Nah. I think it's more like you attaching some mythic significance to a title as if "science" doesn't/shouldn't have rigorous processes associated with it and engineering does. Computer Science/Engineering descriptions are often a historical accident given that, in many schools, CS grew out of the math department and, in other cases, it's part of engineering. (Although I'd note that MIT for example calls it CS even though it's part of the engineering school.)
I agree that there is a base level computer programming that is neither science nor engineering but that doesn't seem to be what you're arguing.
MIT for example calls it CS even though it's part of the engineering school - agreed, but it's not an engineering discipline. The school just manages it, because it's closer to engineering than it is math. However, many math departments control computer science programs still - but it's a general classification in order to put it some place for administration.
I went to school for software engineering and they cautioned us that we weren't really engineers without a licence. However it isn't offered in my state. So some people went to Canada to take the test for fun, simply to be able too call themselves legally professional engineers.
CS is a sub-set of specialization from math - ergo a science. A scientist is one thing, as with an engineer is a very distinct animal separate from this. Opinion still holds.
Computer Science is in no way a subset of Electrical Engineering.
I was in Computer Engineering, which is a subset of Electrical Engineering, and looked at transferring to Computer Science since I was more interested in software than hardware.
The two disciplines are enormously different and I'd basically have to do-over two years. Engineering forces everyone through the same fundamentals, you learn about physics, chemistry, and do outrageous amounts of math. In Computer Science it's a whole different track apart from the small amount of overlap in the programming courses.
At my university the Engineering Department was a separate entity from the entire school. Any engineering graduate was also on track to get their P.Eng. Computer Science students cannot get this without an engineering degree.
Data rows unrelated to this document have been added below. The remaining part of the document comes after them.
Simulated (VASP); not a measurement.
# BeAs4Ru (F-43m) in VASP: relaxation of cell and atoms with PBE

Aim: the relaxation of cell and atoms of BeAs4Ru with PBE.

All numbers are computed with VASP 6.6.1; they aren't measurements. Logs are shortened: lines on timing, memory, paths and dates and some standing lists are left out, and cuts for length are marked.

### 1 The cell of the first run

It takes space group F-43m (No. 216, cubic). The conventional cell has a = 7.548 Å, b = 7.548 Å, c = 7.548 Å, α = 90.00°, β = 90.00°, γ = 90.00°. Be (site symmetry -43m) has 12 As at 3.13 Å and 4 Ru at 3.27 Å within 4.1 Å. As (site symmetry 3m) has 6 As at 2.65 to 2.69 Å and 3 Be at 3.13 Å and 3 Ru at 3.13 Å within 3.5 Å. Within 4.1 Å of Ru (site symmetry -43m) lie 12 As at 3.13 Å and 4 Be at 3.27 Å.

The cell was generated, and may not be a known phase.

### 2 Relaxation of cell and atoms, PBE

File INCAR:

At MIT, Course 6 is Electrical Engineering and Computer Science. 6-3 is Computer Science and Engineering and corresponds to a classic CS degree. 6-1 is more of a classic EE degree.
Historically and in practice at many schools the CompSci program came out of the EE school. To say it's not a subset is simply wrong. You think math professors were the ones wiring up early experimental computer hardware?
Sounds like a strange computer science track at your school. And subpar, to be honest.
I agree that there is a base level computer programming that is neither science nor engineering but that doesn't seem to be what you're arguing.